Co-founder Michael Hingston, who now runs Porch Light Books, said the numbers no longer made sense, but the philosophy behind print still does. "People love buying beautiful books, and in fact, the philosophy here is that because you can just get the words on a screen if you want to, if it's going to be a book, it should be a nice-looking book," Hingston said. "I think the only way publishers are going to survive is if they lean into what they do differently than ebooks or audiobooks, which is really making a print object that people want to keep and want to look at."

Founded in 2015 with Calgary-based Natalie Olsen, the firm sold 20,000 short story collections over a decade. The Short Story Advent Calendar — inspired by beer and LEGO advent calendars — became the company's flagship. It got a massive break in its second year when American comedian Patton Oswalt, who voiced Remy in Ratatouille, discovered a copy and tweeted daily reviews. That led to a collaboration: the Ghost Box horror collection, which drew attention from major American publications.

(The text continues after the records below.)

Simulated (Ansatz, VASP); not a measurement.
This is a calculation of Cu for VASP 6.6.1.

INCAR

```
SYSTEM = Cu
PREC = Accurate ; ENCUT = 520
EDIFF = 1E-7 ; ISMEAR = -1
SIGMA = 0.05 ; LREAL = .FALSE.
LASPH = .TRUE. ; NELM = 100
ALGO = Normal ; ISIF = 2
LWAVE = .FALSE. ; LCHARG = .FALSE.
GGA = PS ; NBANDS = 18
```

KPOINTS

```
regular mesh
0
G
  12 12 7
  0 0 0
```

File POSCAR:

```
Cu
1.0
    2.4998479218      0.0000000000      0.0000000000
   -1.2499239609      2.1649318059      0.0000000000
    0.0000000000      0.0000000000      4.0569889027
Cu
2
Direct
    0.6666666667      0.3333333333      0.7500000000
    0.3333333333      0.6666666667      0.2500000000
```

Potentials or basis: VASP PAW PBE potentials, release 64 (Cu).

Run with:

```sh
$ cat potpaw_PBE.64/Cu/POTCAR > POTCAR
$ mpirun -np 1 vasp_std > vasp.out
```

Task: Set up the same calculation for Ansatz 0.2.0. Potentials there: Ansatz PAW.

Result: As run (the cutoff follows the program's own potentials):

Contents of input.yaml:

Hingston & Olsen specialized in deluxe anthologies and box sets. Collaborators included rare book dealer Rebecca Romney, author Kevin Wilson, and Alberto Manguel, director of the Centre for Research into the History of Reading in Portugal. "We got really ambitious … It didn't really matter if we thought the odds were good, I always start from the top and just work down and see who will say yes," Hingston said. "We had an amazing hit rate."

Ninety percent of sales were direct-to-consumer — bookstores take too large a cut for a small, no-sales-team publisher to survive. But now that he runs his own bookstore, Hingston has more understanding of retail.